That’s the only “hard rule” of loop return results, however…

…many common loops return a BLANK! if the body never ran

>> loop 0 [<unreturned>]
== _

>> for-each x [] [<unreturned>]
== _

To distinguish this case (and the breaking case) from normal running, such loops also “voidify” a body result of blank or null:

>> for-each x [1 2 3] [null]
// #[void] 

>> loop 1 [_]
// #[void]

>> x: true while [x] [x: false] // evaluating to logic false still works
== #[false] // so you can get a "falsey" result even if the body runs to completion

Remember that voids may be cantaknerous values, but they are nonetheless "ANY-VALUE!"s…hence they will trigger THEN and not trigger ELSE. But if you try to use void with conditional logic and test it for truth or falsehood, you’ll get an error.

Reacting to BREAKs and empty loops is easy!

Loop aggregators aren’t the only place that benefits from being able to tell what happened with a loop from its result. Plain user code reaps the benefits as well.

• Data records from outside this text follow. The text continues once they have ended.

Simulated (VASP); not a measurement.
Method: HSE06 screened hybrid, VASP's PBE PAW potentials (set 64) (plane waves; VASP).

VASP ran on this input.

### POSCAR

Right off the bat, if your loop body always returns a truthy thing, you can leverage the result to make sure at least one body ran and there wasn’t a break:

all [
    for-each x block [
         if some-test x [break]
         <truthy-result>
    ]
    // ^-- falsey to interrupt ALL if block is empty, or BREAKs
    ...
]

If you don’t want to count not having the body run as an equivalent result to a BREAK in a situation like this, leverage the fact that BLANK! is a value to trigger THEN and truthyify that case:

all [
    for-each x block [
         if some-test x [break]
         <truthy-result>
    ] then [true]
    // ^-- only on BREAK is it now falsey to interrupt the ALL
    ...
]

If you’re only concerned with whether a loop BREAKs, then ELSE is the ticket:

for-each x block [
   if some-test x [break]
   <truthy-result>
] else [
    // This code runs only if the loop breaks
    // ...so it still runs even if block is []
]

You can combine that with THEN to segregate code when the loop doesn’t break:

for-each x block [
   if some-test x [break]
   <truthy-result>
] then [
    // This code runs only if the loop doesn't break
] else [
    // This code runs only if the loop breaks
]

You can use AND and OR to test the logic cases:

for-each x block [
    if some-test x [break]
    <truthy-result>
] or [
    // This code runs if the loop breaks -or- DIDN'T
    // run the body at least once
]

for-each x block [
    if some-test x [break]
    <truthy-result>
] and [
    // This code runs if the loop doesn't break and ran
    // the body at least once
]

Practical example?

Here’s a very cool real world case from the console code:

pos: molded: mold/limit :v 2048
loop 20 [
    pos: next (find pos newline else [break])
] then [
    insert clear pos "..."
]

You have up to 2048 characters of data coming back from the mold, ok. Now you want just the first 20 lines of that. If truncation is necessary, put an ellipsis on the end.

loop 20 obviously will always try and run the body at least once. (So the loop will never return blank here.)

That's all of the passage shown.